Wide Mean-Field Bayesian Neural Networks Ignore the Data
- URL: http://arxiv.org/abs/2202.11670v1
- Date: Wed, 23 Feb 2022 18:21:50 GMT
- Title: Wide Mean-Field Bayesian Neural Networks Ignore the Data
- Authors: Beau Coker, Wessel P. Bruinsma, David R. Burt, Weiwei Pan, Finale
Doshi-Velez
- Abstract summary: We show that mean-field variational inference entirely fails to model the data when the network width is large.
We show that the optimal approximate posterior need not tend to the prior if the activation function is not odd.

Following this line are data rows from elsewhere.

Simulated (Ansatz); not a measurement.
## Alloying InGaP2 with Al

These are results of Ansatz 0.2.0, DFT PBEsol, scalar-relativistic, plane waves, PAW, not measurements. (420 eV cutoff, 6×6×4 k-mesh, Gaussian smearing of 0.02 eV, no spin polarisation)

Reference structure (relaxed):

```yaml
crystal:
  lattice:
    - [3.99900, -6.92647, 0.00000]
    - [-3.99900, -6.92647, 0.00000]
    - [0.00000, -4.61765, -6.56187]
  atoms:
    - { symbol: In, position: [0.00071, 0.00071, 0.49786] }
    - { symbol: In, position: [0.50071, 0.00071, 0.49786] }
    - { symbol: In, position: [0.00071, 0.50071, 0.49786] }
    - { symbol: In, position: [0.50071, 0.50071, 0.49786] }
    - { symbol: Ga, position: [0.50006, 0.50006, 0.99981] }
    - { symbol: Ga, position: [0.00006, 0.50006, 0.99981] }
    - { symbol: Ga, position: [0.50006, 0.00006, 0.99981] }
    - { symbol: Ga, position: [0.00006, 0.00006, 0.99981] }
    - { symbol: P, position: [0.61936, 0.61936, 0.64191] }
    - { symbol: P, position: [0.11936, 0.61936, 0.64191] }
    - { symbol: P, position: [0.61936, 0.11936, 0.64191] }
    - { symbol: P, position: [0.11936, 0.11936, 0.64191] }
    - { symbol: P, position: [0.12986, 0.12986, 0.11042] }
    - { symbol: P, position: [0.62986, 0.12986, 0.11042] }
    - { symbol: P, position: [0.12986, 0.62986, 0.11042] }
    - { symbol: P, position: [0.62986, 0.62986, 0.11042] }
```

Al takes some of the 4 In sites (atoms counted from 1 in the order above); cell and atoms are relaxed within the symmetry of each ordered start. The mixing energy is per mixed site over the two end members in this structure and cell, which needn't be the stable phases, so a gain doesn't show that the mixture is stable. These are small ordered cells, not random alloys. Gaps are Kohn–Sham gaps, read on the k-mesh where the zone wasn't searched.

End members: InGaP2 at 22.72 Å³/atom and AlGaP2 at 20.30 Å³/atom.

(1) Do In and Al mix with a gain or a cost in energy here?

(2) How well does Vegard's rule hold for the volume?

- Score: 29.050507540280922
- License: http://creativecommons.org/licenses/by/4.0/
- Abstract: Bayesian neural networks (BNNs) combine the expressive power of deep learning
with the advantages of Bayesian formalism. In recent years, the analysis of
wide, deep BNNs has provided theoretical insight into their priors and
posteriors. However, we have no analogous insight into their posteriors under
approximate inference. In this work, we show that mean-field variational
inference entirely fails to model the data when the network width is large and
the activation function is odd. Specifically, for fully-connected BNNs with odd
activation functions and a homoscedastic Gaussian likelihood, we show that the
optimal mean-field variational posterior predictive (i.e., function space)
distribution converges to the prior predictive distribution as the width tends
to infinity. We generalize aspects of this result to other likelihoods. Our
theoretical results are suggestive of underfitting behavior previously
observered in BNNs. While our convergence bounds are non-asymptotic and
constants in our analysis can be computed, they are currently too loose to be
applicable in standard training regimes. Finally, we show that the optimal
approximate posterior need not tend to the prior if the activation function is
not odd, showing that our statements cannot be generalized arbitrarily.